Brad DeLong and Prince Alwaleed both have theories on why Citigroup imploded as it did. Brad thinks its a combination of factors — bad modelling of tail risks; bad modelling on the subject of house prices; an unprecedented spike in risk premiums — all mixed up with the inherently levered-and-unstable banking business model. Add in some bad luck and lumbering size, and you get what we got.
Prince Alwaleed, on the other hand, thinks it’s all Chuck Prince’s fault.
I come down in the middle on this one. Yes, banking is inherently risky, and susceptible to bank runs and other tail risks. But all good career bankers understand that, on a very fundamental and intuitive gut level — which is exactly why banking and bankers have historically been so boring.
What happened at Citigroup was that the good career bankers, as typified by John Reed, were pushed out. Sandy Weill and Jamie Dimon, for all their aggressiveness, did have a gut-level understanding of the banking business, and in hindsight it’s pretty clear that Sandy’s Citigroup did not take on the kind of crazy model-based risks that Prince’s Citigroup seemed very comfortable with. Neither, for that matter, did Dimon’s Bank One, or Dimon’s JP Morgan.
But Prince was not a career banker, he was a lawyer, brought in to be strong where Weill was weak — which was mainly in dealing with regulators around the world. But when Tommy Maheras and other big swinging dicks from Salomon Smith Barney started making enormous sums of money in structured debt products, Prince considered his role to be cheerleader rather than risk manager, and told them all to keep on dancing. I think it’s fair to say that if Dimon had been in charge rather than Prince, a lot of those mistakes would never have happened.

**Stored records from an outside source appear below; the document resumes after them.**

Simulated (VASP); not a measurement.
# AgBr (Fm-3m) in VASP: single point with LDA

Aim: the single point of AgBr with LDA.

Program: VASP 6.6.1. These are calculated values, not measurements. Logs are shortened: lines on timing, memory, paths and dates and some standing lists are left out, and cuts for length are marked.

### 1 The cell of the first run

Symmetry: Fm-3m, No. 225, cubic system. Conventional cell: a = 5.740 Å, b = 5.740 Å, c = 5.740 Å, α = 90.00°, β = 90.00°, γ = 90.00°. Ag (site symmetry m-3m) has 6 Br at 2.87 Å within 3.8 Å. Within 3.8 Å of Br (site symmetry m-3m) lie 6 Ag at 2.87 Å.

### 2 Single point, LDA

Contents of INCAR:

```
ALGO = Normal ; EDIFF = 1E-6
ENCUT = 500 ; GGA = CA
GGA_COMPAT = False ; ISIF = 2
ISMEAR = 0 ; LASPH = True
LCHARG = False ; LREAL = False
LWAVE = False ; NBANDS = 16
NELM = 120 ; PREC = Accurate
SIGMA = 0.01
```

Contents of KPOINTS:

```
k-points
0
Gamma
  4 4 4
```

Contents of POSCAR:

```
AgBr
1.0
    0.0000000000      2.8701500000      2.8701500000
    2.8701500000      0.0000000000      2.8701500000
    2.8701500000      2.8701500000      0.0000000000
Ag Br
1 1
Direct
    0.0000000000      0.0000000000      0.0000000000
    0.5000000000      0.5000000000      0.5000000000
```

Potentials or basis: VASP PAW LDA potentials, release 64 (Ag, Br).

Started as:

What about Rubin and Pandit? They’re investment bankers, and investment bankers often have a naive faith in the powers of dynamic hedging and risk management to be able to protect large institutions from enormous unexpected losses. At Goldman Sachs and Morgan Stanley that might even be the case — but at Citigroup, with its super-senior CDO tranches and its liquidity puts and its off-balance-sheet investment vehicles, the only coherent way to manage risk is to be very conservative at every point in the chain.
At Goldman, you can have the mortgage desk taking one type of risk and the CDS desk taking another type of risk and a very clever risk manager overseeing them both, often the CEO himself, ensuring that the risks they take cancel each other out. At Citi, just as at all commercial banks, that could never happen: once the risk is on the bank’s books, it just sits there, festering, until it either matures away or it blows up. That’s why commercial banks are more boring than investment banks. And that’s why it’s fair to pin a fair amount of Citi blame on managers from the investment-banking side, such as Rubin and Pandit and even Prince, who ran the investment bank before he was elevated to CEO.
Prince Alwaleed says that he’s looking for Citi’s share price to soar quickly back to its former heights, just as quickly as it fell. With shareholders like that, I’m not optimistic about Citi’s long-term prospects. This company is not amenable to quick fixes; rather, it has to get back to its commercial-banking roots, and start doing boring things like training up good loan officers and taking full responsibility for underwriting the asset side of its balance sheet. If it takes on more risk in an attempt to boost the share price, things are likely to continue to deteriorate.